Family ties: GM’s cash-strapped European division will team up with loss-making PSA Peugeot Citroen to work on a replacement for the Vauxhall/Opel Zafira and other products.

Happy families as GM and PSA plan to share next-gen compact people-movers

25 Jan 2013

GENERAL Motors and PSA Peugeot Citroen will jointly develop people-movers, a compact SUV and a new platform for the next generation of Opel/Vauxhall, Peugeot and Citroen light cars under the strategic partnership formed almost a year ago.

The alliance plans to co-develop a C-segment (small) people-mover to replace the Opel/Vauxhall Zafira, the first generation of which was sold as a Holden in Australia between 2001 and 2005 and could make a comeback wearing Opel badges.
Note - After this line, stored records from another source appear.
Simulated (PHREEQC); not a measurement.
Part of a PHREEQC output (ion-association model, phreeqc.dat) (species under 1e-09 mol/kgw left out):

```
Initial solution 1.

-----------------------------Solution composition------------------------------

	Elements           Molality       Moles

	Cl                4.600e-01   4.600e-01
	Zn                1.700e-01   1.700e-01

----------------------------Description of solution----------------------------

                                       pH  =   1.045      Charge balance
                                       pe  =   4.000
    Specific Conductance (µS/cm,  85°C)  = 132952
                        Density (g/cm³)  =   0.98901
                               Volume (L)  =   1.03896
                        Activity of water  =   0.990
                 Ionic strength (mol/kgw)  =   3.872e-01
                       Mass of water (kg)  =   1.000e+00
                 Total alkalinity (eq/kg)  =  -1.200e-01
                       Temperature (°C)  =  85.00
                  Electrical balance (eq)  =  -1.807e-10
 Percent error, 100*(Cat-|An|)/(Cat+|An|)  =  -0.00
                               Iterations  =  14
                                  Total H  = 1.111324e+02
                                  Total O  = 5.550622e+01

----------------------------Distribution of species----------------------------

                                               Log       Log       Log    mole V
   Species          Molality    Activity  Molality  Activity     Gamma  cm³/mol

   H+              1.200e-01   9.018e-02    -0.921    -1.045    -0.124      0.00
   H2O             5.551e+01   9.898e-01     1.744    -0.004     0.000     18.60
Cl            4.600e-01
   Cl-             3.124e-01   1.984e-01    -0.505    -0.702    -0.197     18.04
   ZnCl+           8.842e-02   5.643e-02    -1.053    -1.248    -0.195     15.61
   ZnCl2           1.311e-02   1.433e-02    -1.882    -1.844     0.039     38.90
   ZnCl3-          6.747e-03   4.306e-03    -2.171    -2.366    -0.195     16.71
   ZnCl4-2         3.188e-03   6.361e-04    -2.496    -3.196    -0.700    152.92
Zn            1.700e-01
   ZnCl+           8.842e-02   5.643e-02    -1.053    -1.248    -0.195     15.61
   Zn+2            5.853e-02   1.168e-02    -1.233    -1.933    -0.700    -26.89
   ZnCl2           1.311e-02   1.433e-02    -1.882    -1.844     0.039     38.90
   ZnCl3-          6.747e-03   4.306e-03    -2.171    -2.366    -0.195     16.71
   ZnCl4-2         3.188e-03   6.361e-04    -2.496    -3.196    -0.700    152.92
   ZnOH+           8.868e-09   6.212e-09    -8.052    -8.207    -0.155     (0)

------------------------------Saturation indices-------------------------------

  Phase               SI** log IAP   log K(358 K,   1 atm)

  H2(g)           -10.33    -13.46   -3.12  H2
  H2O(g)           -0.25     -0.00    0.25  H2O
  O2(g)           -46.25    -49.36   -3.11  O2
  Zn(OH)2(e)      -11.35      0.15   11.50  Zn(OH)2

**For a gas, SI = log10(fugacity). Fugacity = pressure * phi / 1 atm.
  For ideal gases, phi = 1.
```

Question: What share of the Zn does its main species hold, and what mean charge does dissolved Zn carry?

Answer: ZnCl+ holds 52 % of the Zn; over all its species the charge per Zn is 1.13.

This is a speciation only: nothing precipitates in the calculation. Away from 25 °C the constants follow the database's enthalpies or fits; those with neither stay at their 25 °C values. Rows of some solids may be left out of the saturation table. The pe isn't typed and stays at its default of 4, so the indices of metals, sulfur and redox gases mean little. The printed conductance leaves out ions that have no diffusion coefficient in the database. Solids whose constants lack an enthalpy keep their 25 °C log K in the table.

PSA’s Peugeot brand will get a new compact SUV as part of the deal, which is likely to replace the Mitsubishi ASX-based 4008, although there was no mention of Citroen getting a replacement for its similar C4 Aircross.

A prime candidate to underpin these vehicles is PSA’s new lightweight modular platform, called EMP2, which was shown at a recent innovation event in Paris and can support a wide range of body styles including wagon, people-mover and SUV.

Development of new B-Segment (light) people-movers will be led by GM but developed on PSA platforms to replace Opel’s Meriva, and could become the next Citroen C3 Picasso while providing Peugeot with a product to sit below its 3008 crossover.

52 center imageLeft: PSA chairman Philippe Varin and GM vice chairman Steve Girsky (right).

Next-generation Opel/Vauxhall and PSA low-emission light cars will be based on a new co-developed platform, which could be a re-working of EMP2.

The recently launched Peugeot 208 rides on a re-engineered version of the 207’s platform and the current Opel/Vauxhall Corsa light car is based on a platform shared with Fiat’s Punto and is overdue for replacement.

GM and PSA also intend to co-develop a new generation of high performance, efficient three-cylinder petrol engines based on PSA’s three-pot engine that is already doing service in the 208 light car.

The strategic alliance between GM’s loss-making European operation and the struggling French conglomerate, announced in February last year, aims to cut costs and boost economies of scale.

In addition to sharing the cost of developing new products, the alliance extends to the creation of a joint purchasing organisation aimed at lowering the cost of sourcing shared components.

At the vehicle development announcement in Brussels overnight, GM vice chairman Steve Girsky and PSA chairman Philippe Varin also outlined their intentions to further expand their alliance to make the most of opportunities in growing markets such as Latin America and Russia.

PSA is no stranger to vehicle sharing, having partnerships with Toyota, Mitsubishi and BMW.

The French group’s collaboration with Toyota to develop and build the Peugeot 107/Citroen C1/Toyota Aygo city cars was extended last year to mid-size vans for the European market.

Mitsubishi has a deal with PSA enabling Peugeot and Citroen to sell rebadged i-MiEV electric cars and the BMW Group has a long-standing four-cylinder engine sharing arrangement with PSA.

Apart from Corsa sharing Fiat Punto underpinnings, GM Europe’s partnerships are largely in the commercial vehicle sector, sharing mid-sized and large vans with Renault-Nissan and its compact Combo van based on Fiat’s Doblo – which is also sold in the US under Chrysler’s commercial brand, Ram.